It also gave the King opportunity to a policy of
”divide et impera” [Latin for ”divide and rule],
since Thomas of Lancaster loathed Lord Badlesmere
and would probably not come to Lady Badlesmere’s assistance, when the castle were besieged. [357]

And Thomas of Lancaster
fell right into the trap [poor Lord Thomas, not very smart
and dishonourable, the Lady was in need…..] and indeed didn’t help , even ordered the Marcher Lords not to  …..[358]
Lord Badlesmere himself assembled an army and tried
to help his wife and break the siege of the castle, but
was not able to do so, since Thomas of Lancaster
and the Marcher Lords didn’t come to his aid …[359]

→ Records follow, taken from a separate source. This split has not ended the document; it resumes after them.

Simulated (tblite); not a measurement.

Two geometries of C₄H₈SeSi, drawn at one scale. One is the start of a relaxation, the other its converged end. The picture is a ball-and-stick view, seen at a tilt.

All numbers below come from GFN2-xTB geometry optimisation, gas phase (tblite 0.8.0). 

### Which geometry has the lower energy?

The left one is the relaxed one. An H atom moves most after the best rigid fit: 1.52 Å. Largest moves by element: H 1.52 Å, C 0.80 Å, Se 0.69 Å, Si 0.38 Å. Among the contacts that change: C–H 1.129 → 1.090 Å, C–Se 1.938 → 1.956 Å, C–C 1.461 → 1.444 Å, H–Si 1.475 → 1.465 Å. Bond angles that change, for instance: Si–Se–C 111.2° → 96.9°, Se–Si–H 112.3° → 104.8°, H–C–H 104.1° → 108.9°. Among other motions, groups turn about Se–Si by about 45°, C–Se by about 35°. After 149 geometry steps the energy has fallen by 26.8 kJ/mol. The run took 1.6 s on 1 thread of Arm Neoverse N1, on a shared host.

This strategic failure of Lancaster led to a major strengthening of the position of the King:

Because of the insult to the Queen and King’s readiness
to go á royal ”fist to fist, toe to toe on this,
many barons and volunteers indeed rallied
to his  assistance ……[360]

AND his victory would lead to his regaining control of South-East England…..
Another ”great” thing happened
Edward II felt his position strong enough to revoke the
banishment order of the Despensers in december 1321…..[361]
So the same mess started over again……

THAT’S WHY I STATED, THAT ONE OF THE
CAUSES OF THE DEFEAT OF THE CONTRARIANTS
WAS UNDERLYING FEUDS [as between Thomas of Lancaster and Lord Badlesmere] AND THE DEVIOUS DIVIDE ET IMPERA POLICY OF THE KING…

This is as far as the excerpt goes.